How to calculate EPS
The basic formula for calculating EPS is as follows:
(Net income of the company – Preferred dividends) / Number of outstanding shares of the company
Net income = Amount of money left over in the company’s reporting period post deduction of cash and non-cash expenditure.
To calculate EPS for a company, you will need to dive into the company’s public filings which are provided in the quarterly Forms 10-Q and 10-K
A simple example
To perform a basic EPS calculation for a stock, let’s consider the Asian Paints stock ASIANPAINT. Assume the net profit of ASIANPAINT to be INR 574 Cr for the latest fiscal year. Now assume they had 959,20,000 (959.20 Mn) outstanding shares. By analysing ASIANPAINT’s balance sheet, if we discover 0 dividends, application of the above formula would result in
EPS = (5,74,00,00,000 – 0) / 959,20,000 = 59.84
Types of EPS
EPS calculations are broadly classified into three main categories
- Trailing EPS: It is calculated based solely on the previous year’s figures for the company.
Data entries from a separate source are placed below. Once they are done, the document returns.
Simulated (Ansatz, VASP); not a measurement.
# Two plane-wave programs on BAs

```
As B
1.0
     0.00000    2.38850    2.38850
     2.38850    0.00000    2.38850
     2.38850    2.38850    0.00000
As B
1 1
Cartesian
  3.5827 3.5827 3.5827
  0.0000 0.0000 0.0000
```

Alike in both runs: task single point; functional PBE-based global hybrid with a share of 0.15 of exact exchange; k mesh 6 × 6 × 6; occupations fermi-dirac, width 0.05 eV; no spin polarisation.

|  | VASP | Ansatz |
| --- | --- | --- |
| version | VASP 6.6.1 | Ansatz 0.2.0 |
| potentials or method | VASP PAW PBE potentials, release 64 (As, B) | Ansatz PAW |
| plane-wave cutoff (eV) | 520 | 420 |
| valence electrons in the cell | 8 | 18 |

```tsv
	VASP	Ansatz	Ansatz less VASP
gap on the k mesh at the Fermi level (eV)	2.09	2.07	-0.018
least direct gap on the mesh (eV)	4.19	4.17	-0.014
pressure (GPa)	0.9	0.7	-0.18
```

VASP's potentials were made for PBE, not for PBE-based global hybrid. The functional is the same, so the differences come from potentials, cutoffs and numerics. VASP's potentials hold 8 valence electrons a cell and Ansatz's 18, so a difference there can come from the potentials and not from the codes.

- Current EPS: This value is based on the company’s current projections along with the available figures.
- Forward EPS: This value depends on the company’s anticipated future projections and estimated figures.
There are many different types of EPS calculations including
- Basic EPS: The basic EPS is derived using the simple calculation:
(Net income of the company – Preferred dividends) / Number of outstanding shares of the company - Diluted EPS: This accounts for all potential outstanding shares. It takes into account the company’s convertible securities. The formula for calculating the diluted EPS is as follows:
Diluted EPS = (Net income – Preferred Dividends) / (Common Shares + Diluted Shares)
- Adjusted EPS: Adjusted EPS is the EPS calculated using a net income figure adjusted for one-time expenses and profits.
- Reported EPS, also known as GAAP (Generally Accepted Accounting Principles) EPS: This is an EPS variation disclosed in the company’s SEC (Securities and Exchange Commission) filings.
- Ongoing EPS, also known as Pro Forma EPS: This is an EPS variation based on ordinary net income.
- Retained EPS: Retained EPS is the profit held by the company rather than being distributed as dividends to shareholders
- Cash EPS: Cash EPS provides the exact cash amount earned.
- Book Value EPS: Using the Book Value EPS, investors can calculate the aggregate company equity in each share.
What’s in it for investors?
Determining the EPS will help investors understand which company has higher profitability over others since a higher EPS indicates higher profitability.
- Using the EPS value, investors can zero-in on the absolute profitability of the company.
- It’s also used to calculate the P/E (price-to-earnings) and the PEG (price-to-earnings growth) valuation ratio.
What makes for a good EPS?
A good EPS is one that achieves a year-on-year change. Just using its absolute value, an investor cannot make a judgement about whether its a good or bad EPS. Since it’s a relative measure, it cannot be viewed in isolation and must be judged from different perspectives.
Here are 4 perspectives to judge the EPS for a company:
- Evaluation of the company’s historic data.
- Through comparison against the company’s peers, alongside industry benchmarks.
- By analyzing the market expectations.
- Through the lens of the company’s P/E Ratio.
A growing EPS can be considered good until it conforms to the analyst estimate. If EPS misses the estimate, there is a probability that the stock price could fall.
Ideal method to look at EPS for investors
The best way to look at EPS is in conjunction with the share price through PE ratio. Another way is to check the company’s recent overall performance, competitor performance, as well as analyst predictions alongside the absolute value of EPS.